Maybe a few too many beers and a conversation during Oktoberfest in Germany a few years back.
Lochie Elliot (22), of Paerau, said that was what started the Mongol Rally journey for him and five friends in two 2001 Fiat Puntos, travelling from England to Mongolia and Russia.
He returned home last week after completing the race with friends Stephen and Grant Restieaux, of Clinton, Brendon Thomas, of Middlemarch, James Lyall, of Wanaka, and Fraser Leslie, of Clinton.
Summing up the trip, Mr Elliot said it was a ‘‘really good'' experience and gave them an insight into what life was like in that part of the world.
‘‘It was great to have a look at some of those countries you probably wouldn't go to unless you were on an adventure like the rally.''
The Mongol Rally is a charity race across Europe and Central Asia, to Mongolia and Russia with no prize for first place.
Vehicles must be under 1000cc, no support vehicles are allowed and teams must raise at least $NZ2300 for charity.
His team, ‘‘Sheepish Kiwis'', raised about £1670 ($NZ4000) for Cool Earth, a United Kingdom-based charity chosen by race organisers, which works to save the world's remaining rainforests.
The team took 32 days to travel the 14,000km across Europe, Turkey, Georgia, Kazakhstan, Mongolia and Russia in two vehicles.
The roads throughout the race were ‘‘tough going'', especially in Kazakhstan, where the team avoided driving on the main roads, and instead drove through paddocks.
The poverty along the way in the former Soviet countries as well as ‘‘supposedly Western'' countries, like Hungary and Romania, was an ‘‘eye-opener'', Mr Elliot said.
Highlights included a trip to Gallipoli in Turkey, and seeing the Blue Mosque in Istanbul.
Travelling with friends in cramped conditions was challenging at times too, and the hot weather, with temperatures some days reaching 52degC.
Along the way there was only one small ‘‘break down'' incident, a flat tyre, but otherwise they got through without a hitch, he said.

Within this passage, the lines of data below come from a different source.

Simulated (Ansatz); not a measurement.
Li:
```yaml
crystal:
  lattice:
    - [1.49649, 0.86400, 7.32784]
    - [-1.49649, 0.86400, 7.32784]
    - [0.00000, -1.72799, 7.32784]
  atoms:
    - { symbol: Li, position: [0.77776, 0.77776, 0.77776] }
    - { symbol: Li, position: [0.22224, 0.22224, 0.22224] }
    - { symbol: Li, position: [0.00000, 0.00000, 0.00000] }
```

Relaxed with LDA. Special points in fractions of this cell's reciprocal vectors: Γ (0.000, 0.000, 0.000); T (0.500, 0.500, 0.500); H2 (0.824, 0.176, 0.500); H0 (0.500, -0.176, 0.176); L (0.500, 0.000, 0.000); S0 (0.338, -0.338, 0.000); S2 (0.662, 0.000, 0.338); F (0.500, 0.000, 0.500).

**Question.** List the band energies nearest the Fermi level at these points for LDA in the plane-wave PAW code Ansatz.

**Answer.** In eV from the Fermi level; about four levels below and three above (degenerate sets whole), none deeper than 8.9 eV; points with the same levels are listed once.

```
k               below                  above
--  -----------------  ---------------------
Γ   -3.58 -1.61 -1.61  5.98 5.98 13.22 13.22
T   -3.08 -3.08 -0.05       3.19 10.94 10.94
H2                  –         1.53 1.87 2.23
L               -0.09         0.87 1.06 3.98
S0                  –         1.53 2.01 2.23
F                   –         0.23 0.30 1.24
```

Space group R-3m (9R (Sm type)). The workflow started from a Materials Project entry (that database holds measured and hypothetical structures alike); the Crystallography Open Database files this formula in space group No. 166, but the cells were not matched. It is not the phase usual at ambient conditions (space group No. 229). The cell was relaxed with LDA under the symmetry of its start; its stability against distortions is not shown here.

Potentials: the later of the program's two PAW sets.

However, the vehicles, named Poppy and Fanny, were ‘‘pretty buggered'' by the end of the race, with broken shock absorbers, snapped rear springs, and a ‘‘pretty rusted out'' floor.
Mr Elliot was now working on his family's farm in the Paerau Valley, while team mates were back home in Otago and Australia, while one started his overseas experience in England.
Mr Elliot said he would highly recommend the race to anyone who wanted to do something outside the ‘‘normal'' on their OE.